In a recent memoir, Graham Nash—first with the Hollies, and then Crosby, Stills, Nash & Young—remembers the first time he heard the Everly Brothers’ song “Bye Bye Love.” Nash was on his way to flirt with a girl at the British equivalent of a high school dance when someone put on the tune. It had the power to momentarily halt Nash in his tracks and cause him to forget his lusty pursuit.
As the end of the year approaches, plenty will be written about musical trends in 2013, but most of these pieces won’t mention the sudden uptick in Everly Brothers tributes. Nash’s wasn’t the only one—back in February, the singers Bonnie “Prince” Billy and Dawn McCarthy released What The Brothers Sang, entirely dedicated to the catalogue of Don and Phil Everly. Providing some symmetry in the year, Foreverly, from Billie Joe Armstrong and Norah Jones, was just released. While the Bonnie “Prince” and McCarthy selected songs from across the Everlys’ career, Armstrong and Jones choose to re-do a single album: Songs Our Daddy Taught Us, from 1958, a record with an interesting history.
Songs Our Daddy Taught Us makes a virtue of concision, in length and instrumentation, and precision, in harmony. Guitars are the principal—usually the only—instruments; songs are performed with no flourishes and in tight arrangements. The Everlys’ voices don’t stalk or shadow each other so much as vie for the same space, breathe the same particles of air. The music’s almost claustrophobic, except for the cherubic innocence of tone. That innocence inspired singers in the 1960s, notably the The Beatles, Simon & Garfunkel and the Byrds.
But don’t let the voices fool you: recording Songs Our Daddy Taught Us was a bold, maybe even stupid move, a partial rejection of the early rock and roll—the “Bye-Bye Love,” the “All I Have To Do Is Dream”—that brought the Everlys their burst of late 50s success. In a time when singles sold, they didn’t even release one from the album. At its quickest, Songs Our Daddy Taught Us moves at a lilting pace, but it rarely coheres around a firm rock backbeat; there’s no “Be Bop A-Lula” here. Instead, things tend towards the hymnal “Down In The Willow Garden,” or the waltzing “Lightning Express.”

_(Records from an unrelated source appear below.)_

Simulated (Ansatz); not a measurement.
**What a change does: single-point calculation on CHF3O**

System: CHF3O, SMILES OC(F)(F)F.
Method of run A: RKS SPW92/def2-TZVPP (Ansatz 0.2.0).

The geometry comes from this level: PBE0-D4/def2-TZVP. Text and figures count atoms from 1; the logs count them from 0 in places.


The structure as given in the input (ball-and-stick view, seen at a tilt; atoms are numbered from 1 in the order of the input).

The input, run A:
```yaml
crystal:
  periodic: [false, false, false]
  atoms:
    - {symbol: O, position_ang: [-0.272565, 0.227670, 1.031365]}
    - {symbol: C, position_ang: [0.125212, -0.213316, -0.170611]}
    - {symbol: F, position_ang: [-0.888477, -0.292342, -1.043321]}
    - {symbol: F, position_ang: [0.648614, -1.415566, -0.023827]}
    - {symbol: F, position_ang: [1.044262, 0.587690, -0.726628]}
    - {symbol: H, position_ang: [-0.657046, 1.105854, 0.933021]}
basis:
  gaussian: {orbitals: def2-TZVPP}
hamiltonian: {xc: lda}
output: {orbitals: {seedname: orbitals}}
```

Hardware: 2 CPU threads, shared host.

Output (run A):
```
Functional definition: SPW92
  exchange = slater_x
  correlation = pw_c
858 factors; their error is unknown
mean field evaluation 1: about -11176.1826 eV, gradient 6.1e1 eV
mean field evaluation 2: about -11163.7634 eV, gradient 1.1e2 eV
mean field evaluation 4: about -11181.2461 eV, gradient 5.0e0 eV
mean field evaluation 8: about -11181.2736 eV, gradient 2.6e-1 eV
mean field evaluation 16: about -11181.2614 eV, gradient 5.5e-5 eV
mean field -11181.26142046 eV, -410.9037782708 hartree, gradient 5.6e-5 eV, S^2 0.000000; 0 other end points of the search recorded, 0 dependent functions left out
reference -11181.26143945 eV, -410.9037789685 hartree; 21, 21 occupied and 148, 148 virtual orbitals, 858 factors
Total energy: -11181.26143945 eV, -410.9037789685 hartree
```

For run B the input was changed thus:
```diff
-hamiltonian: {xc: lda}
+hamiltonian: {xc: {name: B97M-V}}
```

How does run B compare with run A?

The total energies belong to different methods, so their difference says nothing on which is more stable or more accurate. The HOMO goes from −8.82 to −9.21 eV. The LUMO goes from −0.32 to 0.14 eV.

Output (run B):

The artists seemed pure and innocent, but this record was defiant, an early example of confounding expectations and turning their back on easy money and market demands. It’s possibly a decision they might have regretted later, because the Everly Bros. only enjoyed a short time in the limelight. The rock ‘n’ roll they helped inspire quickly moved past their idyllic charm, or took it in different directions. (Phil Everly didn’t have much to say about the album, telling The New York Times: “We did some strange albums in our time.”)
Where do Billie Joe Armstrong and Norah Jones fit in all this? Armstrong is known for his work as the lead singer of Green Day, which has a very distant relationship to the Everly Brothers. So diving into a more obscure selection from Don and Phil could be seen as a surprise. But one of pop’s standard career moves these days is for a veteran artist—the first Green Day album came out in 1990—to record some sort of tasteful, “rootsy” project, maybe working with old forms of Americana, covering some jazz standards, or doing a soul-lite album.
For Norah Jones, performing Everly tunes is less of a departure: her first album, which astutely combined soul, country, folk, and pop, existed in that tasteful, rootsy space already. She also covered one of the Everly’s predecessors, Hank Williams, on her debut. Her last few releases have moved into different sonic territory, but Jones has always been interested in older classics.
There’s one final wrinkle: Armstrong and Jones are not actually performing Everly Brothers’ songs, because Songs Our Daddy Taught Us mostly contains covers of traditional songs. So ArmJo are covering, song for song, an album of covers. They are channeling a lost innocence from a supposedly sweeter time—by paying homage to an album that was actually a bold release. There’s a lot of conflict at the foundation of the project.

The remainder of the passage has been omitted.